Location: Dianshan lake, 5 April 2026
A quarter passes, and this notes touches on the more work-oriented focus.
As a side note, in my about page, i should certainly reflect 2026 as a year of China and a growth into management.
As a chief of staff, I last noted on the three “P"s. Not something i read about, but just conveniently slotted it in some easy to remember framework: Priorities, Projects and People.
In a newer capacity as a GM, and in a much sought-after moment of pause and reflection this long weekend (although the longs, are usually cut short by a international mandate - the world never sleeps): I contemplate two main areas:
Overarching Philosophy
First, an overarching mantra firming up into:
Do right by customers, do right by company, do right by employees. This echoes, another mantra on a peresonal / life level: Doing right by the self, Doing right by the world, doing right by others.
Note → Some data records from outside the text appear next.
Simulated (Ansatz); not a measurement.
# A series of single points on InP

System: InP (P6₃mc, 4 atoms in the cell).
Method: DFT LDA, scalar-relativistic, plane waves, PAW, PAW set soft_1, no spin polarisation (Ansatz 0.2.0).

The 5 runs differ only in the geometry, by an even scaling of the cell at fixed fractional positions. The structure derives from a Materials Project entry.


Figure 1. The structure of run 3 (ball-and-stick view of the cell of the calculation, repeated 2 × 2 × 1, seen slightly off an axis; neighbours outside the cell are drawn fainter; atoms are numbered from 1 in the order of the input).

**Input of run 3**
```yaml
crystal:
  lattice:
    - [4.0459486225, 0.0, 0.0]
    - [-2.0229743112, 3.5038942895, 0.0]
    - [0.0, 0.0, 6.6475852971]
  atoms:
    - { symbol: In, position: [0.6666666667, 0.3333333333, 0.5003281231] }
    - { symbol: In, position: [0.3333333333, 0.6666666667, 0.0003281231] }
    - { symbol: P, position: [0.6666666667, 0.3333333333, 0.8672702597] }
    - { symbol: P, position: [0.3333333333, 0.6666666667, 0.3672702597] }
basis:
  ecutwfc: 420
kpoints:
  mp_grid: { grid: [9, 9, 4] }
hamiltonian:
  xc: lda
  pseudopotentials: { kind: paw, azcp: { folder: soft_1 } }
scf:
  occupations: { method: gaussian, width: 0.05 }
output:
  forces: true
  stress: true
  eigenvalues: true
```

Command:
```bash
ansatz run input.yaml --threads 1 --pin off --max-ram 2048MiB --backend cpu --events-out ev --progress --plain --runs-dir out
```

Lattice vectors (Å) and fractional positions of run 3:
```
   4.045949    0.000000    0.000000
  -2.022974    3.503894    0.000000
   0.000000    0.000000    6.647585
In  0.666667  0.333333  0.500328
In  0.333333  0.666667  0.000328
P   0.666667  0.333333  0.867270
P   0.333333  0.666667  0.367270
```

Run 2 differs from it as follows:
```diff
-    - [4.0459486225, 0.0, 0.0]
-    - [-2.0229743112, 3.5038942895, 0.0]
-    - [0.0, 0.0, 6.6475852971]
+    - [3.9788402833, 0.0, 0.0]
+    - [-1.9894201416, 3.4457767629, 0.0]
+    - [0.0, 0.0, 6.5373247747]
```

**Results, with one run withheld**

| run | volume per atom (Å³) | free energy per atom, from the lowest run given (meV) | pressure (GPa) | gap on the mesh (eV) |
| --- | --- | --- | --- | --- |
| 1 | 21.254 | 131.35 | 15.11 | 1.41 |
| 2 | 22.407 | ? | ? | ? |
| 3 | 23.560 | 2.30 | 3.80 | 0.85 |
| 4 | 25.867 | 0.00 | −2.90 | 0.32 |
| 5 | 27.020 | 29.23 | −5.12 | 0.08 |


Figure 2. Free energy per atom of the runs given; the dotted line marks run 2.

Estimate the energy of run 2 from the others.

The nuance here is the balance, and the inherent complexity of trinities. It is not longer an A or B trade-off (link to trade off here), but the starting point of a complex web of decisions.
The Four Ps
Second, and update or even a concretisation of the three P’s. and then more
Priorities
I do need to get better at this, to say no or that we can’t. Less so internally, more for external demands and needs. Often - that means disapointment, hard decisions, and avoiding sunk cost fallacies.
Projects:
Its growth, when a loosely held framework now actually means something more: that i can lock down. Three simple points: Delivery, Time and Budget.
Thats it.
All my Project Managers (or leaders) must consoldiate and have a view of the overall P&L.
People:
Perhaps the more profound of the three, as growiong into leadership feels the burden and heaviness of not just the self but of the many.
I wouldn’t say pander - but there are times when the emotionally charged energies reach a tipping point to balance between several well-intentioned and right-hearted views but drawn into conflcit with one another.
And the softer lens into the extensions of different beings:
- Their hopes, dreams (in the context of career)
- Their wishes to improve themselves for the betterment of their skills
- Their wishes to get married, and afford a dowry (pay increase)
- Their wishes for a more balanced life (workload balance)
- Their despair at certain situations and their own emotional investments.
And perhaps where this thing that they spend 10 hours a day on.
Principles:
Equally profound but newer is Principles.
I love the concept of principles. I document these “fundamentals” or “baselines” in many other forms, on many other topics (many of which are on this blog). They act as
But from a management perspective, I’ve found its use to pin the underlying common denominator that different teams or perspectives can find a common ground and consensus to align on.
This, especially so in lean, start-up mode teams when the availabilty of resources are often constrained, and the Processes and “ideal” set ups are not able to kick in.
It informs project set ups, risk management,
And Several others:…
Probably something to take further, later, but the P list could easily extend:
- Processes: (which i’ve favoured principles over, in the current lifestage of the company)
- Pivots, which I take as a radical form of prioritisation
- Perhaps “Pain Tolerance”: Coming across moments of dissapointment. Moments of despair.
- I tune in to these closely: often when teammates argue, often when a major thing is lost. Making unpopular but right decisions. Letting people down (whether inter)
What hasn’t changed
It is at times of reflection that i still value consistency - and equally what has not changed in my leadership style.
Focusing on Resources, bottlenecks, decisions. That’s all people want really.
The alignment then, to the shareholders and stakehodlers, continue to weigh on the responsibility and justification of actions.